This doesn’t always reduce the amount of code, but it will make the query much easier to follow.
This solution from the ‘Solution Discussions’ thread utilizes a combination of comments, and the AS keyword, replacing subqueries with CTEs to simplify this query and giving more descriptive aliases to the column. Additionally, we changed the capitalization so the SQL keywords are written in uppercase.

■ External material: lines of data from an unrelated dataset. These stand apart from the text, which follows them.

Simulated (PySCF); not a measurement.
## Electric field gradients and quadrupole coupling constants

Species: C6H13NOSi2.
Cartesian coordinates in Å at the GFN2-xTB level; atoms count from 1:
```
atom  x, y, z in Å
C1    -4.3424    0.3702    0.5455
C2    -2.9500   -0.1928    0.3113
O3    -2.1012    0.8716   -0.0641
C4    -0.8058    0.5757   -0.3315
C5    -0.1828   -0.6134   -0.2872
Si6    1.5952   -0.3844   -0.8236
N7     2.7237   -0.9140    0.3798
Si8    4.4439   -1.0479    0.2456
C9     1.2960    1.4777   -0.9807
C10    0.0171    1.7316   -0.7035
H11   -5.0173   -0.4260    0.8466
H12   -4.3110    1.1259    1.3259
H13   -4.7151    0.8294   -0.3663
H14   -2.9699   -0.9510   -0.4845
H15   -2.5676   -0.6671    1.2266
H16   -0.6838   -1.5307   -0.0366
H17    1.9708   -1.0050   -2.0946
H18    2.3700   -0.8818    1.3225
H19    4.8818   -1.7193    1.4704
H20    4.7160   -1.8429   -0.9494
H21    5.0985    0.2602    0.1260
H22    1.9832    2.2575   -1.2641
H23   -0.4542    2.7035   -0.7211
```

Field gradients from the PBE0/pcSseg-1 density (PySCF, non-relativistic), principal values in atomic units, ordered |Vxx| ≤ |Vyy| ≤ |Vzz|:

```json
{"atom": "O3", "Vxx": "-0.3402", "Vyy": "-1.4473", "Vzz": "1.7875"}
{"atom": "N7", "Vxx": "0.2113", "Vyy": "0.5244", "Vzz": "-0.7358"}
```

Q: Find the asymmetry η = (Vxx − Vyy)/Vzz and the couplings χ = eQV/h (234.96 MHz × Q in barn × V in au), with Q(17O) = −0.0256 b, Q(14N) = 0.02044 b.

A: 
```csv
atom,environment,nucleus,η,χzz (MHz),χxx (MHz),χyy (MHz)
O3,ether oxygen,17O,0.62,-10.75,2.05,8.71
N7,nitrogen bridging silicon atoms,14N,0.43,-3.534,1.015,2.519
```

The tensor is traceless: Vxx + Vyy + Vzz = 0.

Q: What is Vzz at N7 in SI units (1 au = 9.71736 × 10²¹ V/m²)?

-- Create distance-per-dollar column
WITH added_distance_per_dollar AS
(SELECT request_id,
request_date,
request_status,
(distance_to_travel/monetary_cost) AS distance_per_dollar
FROM uber_request_logs) -- Create year-month column
,
added_year_month AS
(SELECT *,
TO_CHAR(request_date, 'YYYY-MM') AS year_month
FROM added_distance_per_dollar) -- Adding average distance-per-dollar per year_month
,
added_year_month_avg AS
(SELECT *,
AVG(distance_per_dollar) OVER(PARTITION BY year_month) AS year_month_avg
FROM added_year_month) -- Adding difference between distance_per_dollar and year_month_avg
,
added_difference AS
(SELECT *,
(distance_per_dollar-year_month_avg) AS difference
FROM added_year_month_avg) -- Adding absolute_average_difference
,
absolute_average_difference AS
(SELECT request_id,
request_date,
request_status,
year_month,
ROUND(ABS(difference)::NUMERIC, 2) AS absolute_average_difference
FROM added_difference) -- Final solution
SELECT DISTINCT(year_month),
absolute_average_difference
FROM absolute_average_difference
This way, the entire logic of the query is spread across five CTEs. The code may be longer, but it’s much simpler and easy to understand.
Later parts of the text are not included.